In widely dispersed teams, or multiple teams across large organizations, this may justify rigourous documentation of the naming conventions in use, in conjunction with a workflow that requires developers to validate the naming convention. In smaller, closely-collaborating teams conversation may be sufficient where the developers and analytics integrators convene regularly, however keeping a central record of adopted naming conventions still provides future value.

Why is this useful?

  • The model remains flexible, while identifying the sensitive case specifically and recognizably.
  • The programming environment (IDE) will enforce the critical components of the standard.

The value of semantic recognition should not be overlooked: when developers are maintaining code, they will encounter such a function trackBusinessState, and distinguish it as more sensitive than the rest of the application code.

Two Major Caveats

1. Avoid Over-Abstraction

The intent is not to provide a generic template for direct dataLayer interaction. This should never exist in application code:

dataLayer.push({ event: "trackEvent", eventCategory: "engagement", eventAction: "login" });

I’ve seen many cases where the only fixed element of the data model is the trackEvent string.

Approaches like this expose the prescribed data model of Google Analytics to the developer. That’s dangerous, because you’ve probably overlooked constraining it to ensure that the attributes the developer provided were valid. This fosters pollution of the GA reports which effectively unmanaged junk, when the developers neglect to coordinate with analytics stakeholders. In GA this can seriously compromise data quality, and at scale, can make legitimate data inaccessible.

2. Avoid Over-Specification

On the flip-side, it’s possible to become excessively strictured. Taken to an extreme, a team of developers might assume that all tracking should be expressed as separate functions for each event model. While this supports all the benefits of standardization, it becomes a terrible burden to maintain.

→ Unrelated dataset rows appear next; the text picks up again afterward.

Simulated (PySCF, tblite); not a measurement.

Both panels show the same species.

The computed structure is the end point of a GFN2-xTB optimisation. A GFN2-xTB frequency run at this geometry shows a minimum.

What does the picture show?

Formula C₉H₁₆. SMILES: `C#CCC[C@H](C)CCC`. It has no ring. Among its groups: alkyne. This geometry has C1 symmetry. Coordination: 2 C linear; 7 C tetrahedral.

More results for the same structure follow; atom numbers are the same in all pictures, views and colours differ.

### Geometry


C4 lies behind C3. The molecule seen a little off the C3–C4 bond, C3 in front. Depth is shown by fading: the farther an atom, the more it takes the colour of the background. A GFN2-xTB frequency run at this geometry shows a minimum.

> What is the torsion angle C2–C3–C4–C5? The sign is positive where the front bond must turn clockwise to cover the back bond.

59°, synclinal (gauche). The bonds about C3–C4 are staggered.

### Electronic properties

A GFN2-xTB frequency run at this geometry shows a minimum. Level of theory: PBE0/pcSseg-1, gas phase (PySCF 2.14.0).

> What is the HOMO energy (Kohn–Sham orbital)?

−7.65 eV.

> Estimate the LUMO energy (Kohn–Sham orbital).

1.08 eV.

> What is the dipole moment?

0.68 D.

As the business case evolves, the availability of certain business attributes will likely change. When it does, the standard tracking functions that require those attributes may no longer be suitable, and will require replication, replacement, or other adaptation.

The Zen of Flow

With these principles in mind, and enacted by developers and other analytics stakeholders alike, you should find your software projects accelerated, with better data flowing sooner, and adapting faster with the business needs. There will be more time, less confusion, easier successes and a more flexible workflow for all stakeholders.

In a future post I’ll also address an agile model of analytics integration for new projects.

Coming Soon: an iOS Reference Implementation

In the near future, I’ll be releasing an example iOS application, which contains a module embodying these principles. Please watch me on Twitter for updates.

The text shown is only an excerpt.